Construction is now two stories above street level on the seven-story, 106-unit mixed-use building under development at 500 East 14th Street, on the corner of Avenue A in the East Village. The progress can be seen in a Curbed NY report. The entire project, which will include another seven-story, 54-unit component at 524 East 14th Street, will encompass 253,432 square feet, per the latest building permits. There will be 56,610 square feet of retail space on the ground and cellar levels between the two buildings. Over the summer, Target leased 42,367 square feet of space in the larger one. The residential units will be condominiums and should average 1,215 square feet apiece. Extell Development Company is the developer and Beyer Blinder Belle is behind the architecture. Completion is expected in 2017.
Construction has reached the 15th floor on the 80-story, 815-unit mixed-use tower under development at 252 South Street, in the Two Bridges section of the Lower East Side. The latest construction progress can be seen thanks to photos taken by Tectonic and posted to the YIMBY Forums. The most recent building permits indicate the tower, dubbed One Manhattan Square, will eventually rise 823 feet to its pinnacle and encompass 1,261,612 square feet. The ground floor will contain 23,167 square feet of retail space. The residential units, condominiums, will begin on the fifth floor. The apartments will come in one- to three-bedroom configurations and should average 1,364 square feet apiece. A separate 13-story, 205-unit component will contain exclusively affordable rental units. Extell Development Company is the developer and Adamson Associates Architects is behind the design. Completion is expected in 2019.
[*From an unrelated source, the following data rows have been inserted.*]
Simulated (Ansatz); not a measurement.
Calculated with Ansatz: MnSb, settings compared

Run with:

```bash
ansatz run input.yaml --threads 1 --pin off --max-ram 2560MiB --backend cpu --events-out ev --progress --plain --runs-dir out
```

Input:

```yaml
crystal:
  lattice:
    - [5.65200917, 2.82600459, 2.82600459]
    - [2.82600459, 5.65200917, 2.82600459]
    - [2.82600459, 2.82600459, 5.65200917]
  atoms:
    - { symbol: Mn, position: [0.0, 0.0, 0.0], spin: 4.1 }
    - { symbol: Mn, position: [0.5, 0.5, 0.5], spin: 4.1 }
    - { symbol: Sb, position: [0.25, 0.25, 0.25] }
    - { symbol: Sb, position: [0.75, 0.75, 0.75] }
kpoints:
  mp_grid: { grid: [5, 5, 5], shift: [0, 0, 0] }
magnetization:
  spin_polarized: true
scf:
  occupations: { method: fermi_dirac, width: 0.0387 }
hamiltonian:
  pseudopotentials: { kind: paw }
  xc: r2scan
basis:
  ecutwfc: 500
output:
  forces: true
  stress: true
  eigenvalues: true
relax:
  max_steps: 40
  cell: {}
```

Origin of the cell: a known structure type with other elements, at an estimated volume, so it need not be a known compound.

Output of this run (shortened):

YIMBY’s last update on One57 — the 73-story mixed-use tower, with 92 condominiums perched above a 210-key Park Hyatt Hotel, at 157 West 57th Street, in Midtown — was back in August of 2014. At the time, the removal of sidewalk shedding was underway, which signaled that construction had been completed. One last element, however, wasn’t revealed until earlier this week: the structure’s LED crown that faces Central Park. The western half was turned on, as seen in a photo posted to the YIMBY Forums. Renderings have long suggested an illuminated crown on the 1,005-foot-tall tower, which was designed by Paris-based Atelier Christian de Portzamparc. Extell Development Company developed One57. Per a count done in the spring, 38 condos remained unsold.
Construction has reached the 13th floor on the 28-story, 104-unit mixed-use tower under development at 200 East 95th Street (a.k.a. 1681 Third Avenue), on the Upper East Side. The construction progress can be seen thanks to a photo posted to the YIMBY Forums. The latest building permits indicate the tower, dubbed the Kent, will eventually encompass 317,664 square feet and rise 392 feet to its pinnacle. It will have 13,225 square feet of retail space across the ground floor and the first cellar level. The residential units above, which will be condominiums, will range from two- to five-bedrooms, averaging 2,500 square feet apiece. Extell Development Company is the developer and Beyer Blinder Belle is behind the architecture. Champalimaud has been tasked with the interiors and West 8 is the landscape architect. Completion is expected in 2017.
Excavation is complete and foundation work is now underway on a 16-story, 11-unit mixed-use building, technically listed as an expansion of the Park Avenue Christian Church’s five-story rectory. The address is 1010 Park Avenue, between East 84th and 85th streets on the Upper East Side. A photo of the site was posted to Twitter by the church’s neighbor, Regis High School. The project will measure 59,398 square feet and will incorporate some elements of the original rectory’s façade into its facade. The ground floor and two sub-cellar levels will be used by the church, and condominium units, averaging an opulent 5,043 square feet apiece, will take up the floors above. Extell Development Company is the developer and Beyer Blinder Belle is behind the architecture. A construction timeline is not currently known. Since the site sits within the Park Avenue Historic District, the Landmarks Preservation Commission had to approve the project, which happened in January of 2015.